Rail riders will have a new station to look forward to after City Councilors Tuesday unanimously agreed to use an old warehouse in downtown Raleigh as a new train station.
The old Dillon Supply Viaduct Building is just one piece of the puzzle to complete Raleigh’s Union Station, a multi-block, multimodal station to serve as a hub for rail, bus and pedestrian transit.
The Viaduct Building, and other Dillon buildings on the west side of downtown Raleigh, were purchased by Triangle Transit in anticipation of a slow-coming transit overhaul.
Located within the Boylan Wye — a triangular area where multiple train tracks come together — the new station would include increased parking, a large passenger waiting area and an elevated platform. All of which will be a far cry from the cramped Amtrak quarters on West Cabarrus Street. The warehouse’s location makes it a great spot for commuter, light and high-speed rail without interfering with the freight lines.
Although the Council endorsed the building, there are still many steps before construction can begin. The state Department of Transportation must complete an environmental impact study on the area before applying for funding, which would come mostly from federal sources.

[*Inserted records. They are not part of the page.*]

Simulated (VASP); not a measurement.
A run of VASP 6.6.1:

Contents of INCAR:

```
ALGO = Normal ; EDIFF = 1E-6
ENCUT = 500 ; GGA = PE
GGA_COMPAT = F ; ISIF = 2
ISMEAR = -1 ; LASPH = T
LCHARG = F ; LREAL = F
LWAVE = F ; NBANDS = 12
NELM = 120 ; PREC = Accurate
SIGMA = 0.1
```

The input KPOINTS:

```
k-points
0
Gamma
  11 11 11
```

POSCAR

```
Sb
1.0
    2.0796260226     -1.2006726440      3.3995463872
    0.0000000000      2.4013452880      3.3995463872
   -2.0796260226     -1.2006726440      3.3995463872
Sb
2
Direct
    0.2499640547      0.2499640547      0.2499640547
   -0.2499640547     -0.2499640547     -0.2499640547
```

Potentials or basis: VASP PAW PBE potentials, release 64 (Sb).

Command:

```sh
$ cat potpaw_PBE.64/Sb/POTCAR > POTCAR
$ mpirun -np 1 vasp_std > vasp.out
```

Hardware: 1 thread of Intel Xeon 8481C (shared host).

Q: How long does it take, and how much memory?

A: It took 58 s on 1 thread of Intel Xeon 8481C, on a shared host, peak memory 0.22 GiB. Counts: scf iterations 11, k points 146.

There are also some connection and parking challenges that staff must overcome.
The city would kick in $3 million toward the bill, which is estimated to be anywhere from $25 million to $35 million. The city’s contribution was part of the transit bond approved by voters in October.
While plans for light, commuter and high-speed rail continue to be discussed, the station, if built, would be the new home for Amtrak, which is operating out of a station that city staff say is too small for the increasing amount of riders. About 165,000 passengers rode the Charlotte-Raleigh train in 2010.
Technology and Communications Committee Gets First Assignment
The newly formed Technology and Communications Committee has its first assignment for 2012. Members will be reviewing the contracts for new E-Procurement software, which is a computer application that would give the city access to a vast array of goods and services. The E-Procurement application would work in the same way that residents use Amazon.com for products and services.
The application would run in concert with the city’s financial program, known as the enterprise resource planning system. Because the program is cost directed, it will help the city manage spending and contract compliance.
SciQuest will be providing the software for a 5-year contract at an annual cost of $243,950, but the initial cost of the program will be $533,225.
SkyBridge Global will be providing the interfaces that will make the program compatible with the city’s current ERP system for $193,000.
The committee meets on the second and fourth Tuesday of the month at 5 p.m.
Downtown Loan Program Expansion
The boundaries of the Downtown Loan Pool Program, which currently only involves businesses along Fayetteville Street, will be significantly expanded. The program focuses private investment in the area, by providing loans to small business owners.
Fayetteville Street became the primary area for the program because of past revitalization efforts by the city.
The Downtown Raleigh Alliance recommended the city expand the program to include areas where there are possibilities for more street-level retail. Using the 2030 Comprehensive Plan, the group recommended the use of Primary and Secondary Retail Streets for the boundary.
In September, the city approved a $50,000 loan to HL Empire to retrofit one of its properties on East Hargett Street. HL Empire will be leasing the property to Forsaken Media, which produces software applications for games on smart phones and other devices.
Progress Energy Center Fees Increased
Organizations planning on using the Progress Energy Center for the Performing Arts will see a rate increase for everything from the use of staff to cocktail tables.
Staff studied current fees and found that they were below market rate and did not always cover the cost of services.
The new rates will go take effect on July 1. To lessen the cost burden on community groups, staff will review the rates annually. Rates for labor, equipment and services at the Progress Energy Center will be increased by 3 percent to the nearest quarter dollar.
There are no changes to similar fees for the Raleigh Convention Center or Raleigh Amphitheater.
A Horse is a Horse, of Course
The mounted unit of the Raleigh Police Department has a new four-legged officer. The 7-year-old horse was donated by Martha Burke.
The RPD Mounted Unit has about five horses, which were donated by residents. When the horses retire at about age 25, they can return to the original owner or be kept by the officer who worked with the animal the longest.
Before the new horse hits the streets, he will undergo some training to deal with common city sounds, like fireworks, leaf blowers and sirens. While officers regularly use the horses to patrol the city, the mounted unit is most often used during large events.